BEIRUT: Human Rights Watch on Tuesday called on the Syrian Arab Republic’s new authorities to ensure accountability for the mass killings of hundreds of civilians in recent days in the coastal heartland of the Alawite minority.
Violence broke out Thursday as security forces clashed with gunmen loyal to former president Bashar Assad, who is Alawite, in areas along the Mediterranean coast.
Since then, war monitor the Syrian Observatory for Human Rights said security forces and allied groups had killed at least 1,093 civilians, the vast majority Alawites.
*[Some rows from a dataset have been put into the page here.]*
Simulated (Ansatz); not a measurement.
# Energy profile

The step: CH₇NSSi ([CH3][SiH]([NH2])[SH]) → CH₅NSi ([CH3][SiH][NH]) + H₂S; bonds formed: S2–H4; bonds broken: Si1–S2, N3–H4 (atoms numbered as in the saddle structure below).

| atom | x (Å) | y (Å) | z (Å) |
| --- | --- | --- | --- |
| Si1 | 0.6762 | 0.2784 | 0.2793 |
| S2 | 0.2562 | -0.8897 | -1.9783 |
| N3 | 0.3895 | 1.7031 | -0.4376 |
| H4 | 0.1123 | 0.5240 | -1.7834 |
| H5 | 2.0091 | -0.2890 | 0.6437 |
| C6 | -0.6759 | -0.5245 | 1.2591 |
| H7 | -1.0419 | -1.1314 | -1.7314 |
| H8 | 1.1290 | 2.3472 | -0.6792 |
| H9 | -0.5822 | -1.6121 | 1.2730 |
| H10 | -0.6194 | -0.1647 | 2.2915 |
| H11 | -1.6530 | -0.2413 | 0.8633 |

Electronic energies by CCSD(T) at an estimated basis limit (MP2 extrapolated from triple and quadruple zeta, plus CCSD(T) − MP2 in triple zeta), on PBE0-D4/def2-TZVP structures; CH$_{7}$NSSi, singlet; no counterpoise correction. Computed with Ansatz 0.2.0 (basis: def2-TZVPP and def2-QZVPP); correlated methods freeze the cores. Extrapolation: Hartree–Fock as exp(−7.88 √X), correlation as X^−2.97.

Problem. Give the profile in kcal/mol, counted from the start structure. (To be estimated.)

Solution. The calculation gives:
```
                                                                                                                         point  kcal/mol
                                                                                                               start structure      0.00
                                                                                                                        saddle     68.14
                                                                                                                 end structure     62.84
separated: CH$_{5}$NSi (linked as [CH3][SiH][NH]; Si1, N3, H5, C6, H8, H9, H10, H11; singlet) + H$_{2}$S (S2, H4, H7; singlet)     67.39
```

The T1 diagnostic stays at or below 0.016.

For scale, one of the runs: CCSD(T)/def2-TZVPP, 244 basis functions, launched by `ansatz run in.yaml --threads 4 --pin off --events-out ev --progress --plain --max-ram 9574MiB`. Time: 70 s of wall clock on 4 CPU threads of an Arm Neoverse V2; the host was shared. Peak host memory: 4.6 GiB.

“Syria’s new leaders promised to break with the horrors of the past, but grave abuses on a staggering scale are being reported against predominantly Alawite Syrians in the coastal region and elsewhere in Syria,” said HRW’s deputy regional director Adam Coogle.
“Government action to protect civilians and prosecute perpetrators of indiscriminate shootings, summary executions, and other grave crimes must be swift and unequivocal,” he said in a statement decrying the “coastal killing spree.”
The New York-based rights group said it was “not able to verify the number of civilians killed or displaced, but obituaries circulating on Facebook indicate hundreds were killed, including entire families.”
The wave of violence is the worst since forces led by the Islamist group Hayat Tahrir Al-Sham (HTS) launched a lightning offensive that toppled Assad on December 8, capping a 13-year civil war.
Syria’s interim President Ahmed Al-Sharaa, who led HTS, has vowed to “hold accountable, firmly and without leniency, anyone who was involved in the bloodshed of civilians.”
The defense ministry announced on Monday the end of the “military operation” seeking to root out “regime remnants” in the coastal areas.
But according to the Britain-based Observatory, another 120 civilians have been killed since then, the majority of them in Latakia and Tartus provinces on the coast — where much of the earlier violence since last week had occurred.
Authorities have announced the arrest of at least two fighters seen in videos killing civilians, the official news agency SANA reported.
HRW said that “accountability for atrocities must include all parties,” including groups like HTS and the Turkish-backed Syrian National Army that “now constitute Syria’s new security forces.”
“These groups have a well-documented history of human rights abuses and violations of international law,” it added.
HTS, which has its roots in the Syrian branch of jihadist network Al-Qaeda, is still proscribed as a terrorist organization by several governments including the United States.
Since toppling Assad and taking power, Sharaa has vowed to protect Syria’s religious and ethnic minorities.
In its statement, HRW called on the authorities to “fully cooperate with and ensure unhindered access to independent monitors.”
Syria’s presidency had announced that an “independent committee” was formed to investigate the killings.
The panel is due to hold its first press conference later Tuesday.